In the instant case, Plaintiffs Form GDC-12 identifies the appropriate provision of Mohegan Tribal Law, MTC § 4-21, and the claimed statutory bases for the complaint. In this case, there are two:
1. Participation at the request of a Mohegan Tribal governmental or regulatory agency in an investigation or hearing held by such agency; and
2. Retaliation as a result of the filing of a complaint, or the testimony or being about to testify in a proceeding under the Mohegan Tribal Discriminatory Employment Practices (Act],
These are, of course, taken from MTC § 4-24(a). The Court holds that statements contained in Form GDC-12 remain part of Plaintiffs Discriminatory Practices *227complaint notwithstanding the later amendment of the Description of Events.

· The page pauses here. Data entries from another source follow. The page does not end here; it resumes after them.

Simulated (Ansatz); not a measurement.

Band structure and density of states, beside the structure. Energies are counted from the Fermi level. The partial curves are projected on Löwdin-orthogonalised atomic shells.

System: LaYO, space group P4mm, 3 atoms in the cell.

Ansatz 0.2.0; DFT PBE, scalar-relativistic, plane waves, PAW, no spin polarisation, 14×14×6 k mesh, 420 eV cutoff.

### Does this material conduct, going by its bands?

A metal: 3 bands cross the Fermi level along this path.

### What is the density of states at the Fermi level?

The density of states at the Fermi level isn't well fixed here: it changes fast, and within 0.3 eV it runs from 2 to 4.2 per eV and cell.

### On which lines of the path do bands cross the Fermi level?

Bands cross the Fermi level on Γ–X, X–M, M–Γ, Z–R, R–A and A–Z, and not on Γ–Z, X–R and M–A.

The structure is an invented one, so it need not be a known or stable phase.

Accordingly, Defendant’s challenge to Count One on that basis that there is no identification of the waiver of sovereign immunity must fail. It is, of course, not at all clear how the events alleged in Plaintiffs Description of Events fit into the categories of activity prohibited by MTC § 4-24(a), and Defendant could have, but did not, seek the revision of the Count One on this basis. A fair reading of the allegations suggests that the Plaintiff was seeking to enforce the well-known zero tolerance policy of The Mohegan Sun regarding drug use.2 This Court will not speculate as to whether there exists an affirmative duty on the part of the Defendant’s employees to report knowledge or suspicion of illegal drug activity and, if so, whether the same ought to be incorporated into the “investigation” referred to in MTC § 4-24(a)(6). In any event, a claim that the actions of the Defendant violate the provisions of MTC § 4-24(6) is clearly within the limited waiver of sovereign immunity set forth in MTC § 4-28(a)3. As to whether the Plaintiff will sustain her burden under § 4—27(d)4, the same remains to be seen.
Addressing Defendant’s claims that sovereign immunity bars Plaintiffs Count Two, Plaintiff concedes, as she must, that there exists no waiver of sovereign immunity for damage claims brought under the Indian Civil Rights Act, 25 U.S.C. § 1302 (ICRA). That The Mohegan Tribe has not waived its sovereign immunity by the adoption of the Indian Civil Rights Act has long been the holding of this Court. “The adoption of the provisions of the Indian Civil Rights Act by The Mohegan Tribe in its Constitution does not create a waiver of sovereign immunity against a claim for damages.” Worthen v. Mohegan Tribal Gaming Authority, 1 G.D.R. 90, 3 Am. Tribal Law 467, 473 (2001).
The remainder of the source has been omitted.